This post The Trade War Will Get Worse appeared first on Daily Reckoning.
Several years ago, I began warning my readers that a global trade war was likely in the wake of the currency wars. This forecast did not seem like a stretch.
It would simply be a replay of the sequence that prevailed from 1921–39 as the original currency war started by Weimar Germany morphed into trade wars started by the United States and finally shooting wars started by Japan in Asia and Germany in Europe.
The existing currency war started in 2010 with Obama’s National Export Initiative, which led directly to the cheapest dollar in history by August 2011.
The currency war evolved into a trade war by January 2018. Unfortunately, a shooting war cannot be ruled out given current developments in North Korea and the South China Sea.
The reasons the currency war and trade war today are repeating the 1921–39 sequence are not hard to discern. Countries resort to currency wars when they face a global situation of too much debt and not enough growth.
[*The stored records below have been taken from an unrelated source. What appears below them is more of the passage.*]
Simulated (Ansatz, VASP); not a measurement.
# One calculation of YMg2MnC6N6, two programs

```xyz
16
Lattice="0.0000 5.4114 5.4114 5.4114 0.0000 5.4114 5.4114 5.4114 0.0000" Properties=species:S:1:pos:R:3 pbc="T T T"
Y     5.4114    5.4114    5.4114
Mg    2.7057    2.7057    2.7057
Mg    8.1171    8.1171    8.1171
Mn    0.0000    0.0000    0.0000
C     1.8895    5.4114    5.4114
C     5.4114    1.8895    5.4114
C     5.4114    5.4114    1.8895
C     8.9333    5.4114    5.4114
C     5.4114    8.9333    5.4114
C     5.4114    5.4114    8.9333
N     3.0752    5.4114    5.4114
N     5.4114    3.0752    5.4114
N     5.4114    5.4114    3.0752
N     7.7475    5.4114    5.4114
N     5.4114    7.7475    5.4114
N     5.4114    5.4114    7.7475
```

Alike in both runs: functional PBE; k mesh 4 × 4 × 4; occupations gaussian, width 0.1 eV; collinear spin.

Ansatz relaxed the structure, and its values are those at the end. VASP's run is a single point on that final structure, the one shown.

Currency wars are a way to steal growth from trading partners by reducing the cost of exports. The problem is that this tactic does not work because trade partners retaliate by reducing the value of their own currencies. This competitive devaluation goes back and forth for years.
Everyone is worse off and no one wins.
Once leaders realize the currency wars are not working, they pivot to trade wars. The dynamic is the same. One country imposes tariffs on imports from another country. The idea is to reduce imports and the trade deficit, which improves growth. But the end result is the same as a currency war. Trade partners retaliate and everyone is worse off as global trade shrinks.
The currency wars and trade wars can exist side by side as they do today. Eventually, both financial tactics fail and the original problem of debt and growth persists. At that point, shooting wars emerge. Shooting wars do solve the problem because the winning side increases production and the losing side has infrastructure destroyed that needs to be rebuilt after the war.
Yet the human cost is high. The potential for shooting wars exists in North Korea, the South China Sea, Taiwan, Israel, Venezuela and elsewhere. Let’s hope things don’t get that far this time.
What most surprised me about the new trade war was not that it started, but that the mainstream financial media denied it was happening. It’s possible to date the trade war from January 2018 when Trump announced tariffs on solar panels and appliances mostly from China.
A deeper analysis would look back to 2001 when China joined the World Trade Organization (WTO) and immediately began to break the rules, or 2008 when China cheapened its currency to prop up exports during the global financial crisis. But January 2018 is a more formal date because the Trump tariffs were explicit and not indirect as China’s tactics had been.
The media have consistently denied the impact of this trade war. Early headlines said that Trump was bluffing and would not follow through on the tariffs. He did. Later headlines said that China was just trying to save face and would not retaliate. They did.
Today the story line is that the trade war will not have a large impact on macroeconomic growth. It will. The mainstream media have been wrong in their analysis at every stage of this trade war. The trade war is here, it’s highly impactful and it will get worse. The sooner investors and policymakers internalize that reality, the better off they’ll be.
The easiest way to understand the trade war dynamics is to take Trump at his word. Trump is not posturing or bluffing. He will agree to trade deals, but only on terms that improve the outlook for jobs and growth in the U.S. Trump is not a globalist; he’s a nationalist. That may not be popular among the elites, but that’s how he sets policy. Keeping that in mind will help with trade war analysis and predictions.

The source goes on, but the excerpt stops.